Taste the Raclette in Switzerland
Before your eyes, an exquisite feast melts slowly while you impatiently wait for bubbles to start forming on the surface of a big piece of cheese. Little by little, this velvety delicacy starts to glide on your plate and what follows is a unique gastronomic experience in which this aromatic and creamy dairy product comes together with the tastes of toasted bread, cooked vegetables like mushrooms, potatoes or tomatoes, cold cuts and the staple ingredient: pickles. This guilty pleasure is a Swiss dish that is known as raclette and has been popular since the sixteenth century.
The History of Raclette
Its name derives from the French racler that means to scrape, and it refers to the action of scraping with a knife or kitchen spatula the upper layers of cheese as they melt when you expose it to a direct heat source.
One of the stories that tell the supposed origins of the raclette says that Swiss shepherds used to take cheese wheels on their long journeys, and in the evening, when they started feeling hungry, they’d start a bonfire and place the cheese next to it so that it would melt enabling them to eat it with pieces of bread. Nowadays, this way of serving cheese has become an excellent inspiration for dinner parties in which all the guests participate in the cooking and, of course, tasting processes.

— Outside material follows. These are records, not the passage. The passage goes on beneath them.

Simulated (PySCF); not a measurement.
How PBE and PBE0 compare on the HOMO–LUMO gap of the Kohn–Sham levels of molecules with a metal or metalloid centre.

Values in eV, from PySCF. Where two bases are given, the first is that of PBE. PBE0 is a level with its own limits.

In general, this recipe is prepared with a type of cheese that is named like the dish; however, DINKtravelers recommends trying it as well with Edam cheese –a softer version of Gouda– and to avoid using most varieties of strong cheese because, apart from overshadowing the taste of the accompaniments and emanating an intense aroma, they might lose their consistency and crumble after exposing them to fire.
Raclette Wine Pairing
When you travel to Switzerland, don’t miss the chance to taste this dish that, without doubt, will give you enough energy to get through a day of rock climbing and trekking in summer or skiing in winter. Visit your favorite restaurant with a view of the Alps and order a raclette like an expert by pairing it with a dry white wine such as a dry Chenin Blanc, which will cut the creamy qualities of cheese without overshadowing its tastes. If you prefer something more refreshing like a beer, your ideal option will be a light beer or perhaps a Belgian imported pink beer. The latter will help complement the intense tastes of cold cuts thanks to its fruity notes. Are you cold? Even if it seems like a contradiction given the heat that is produced by the fire as it melts the cheese, the traditional way to eat a raclette is with a cup of tea, so you may order an herbs or mint blend.
When you travel with friends, try this interactive feast and enjoy it while you allow your dinner party to linger until dawn.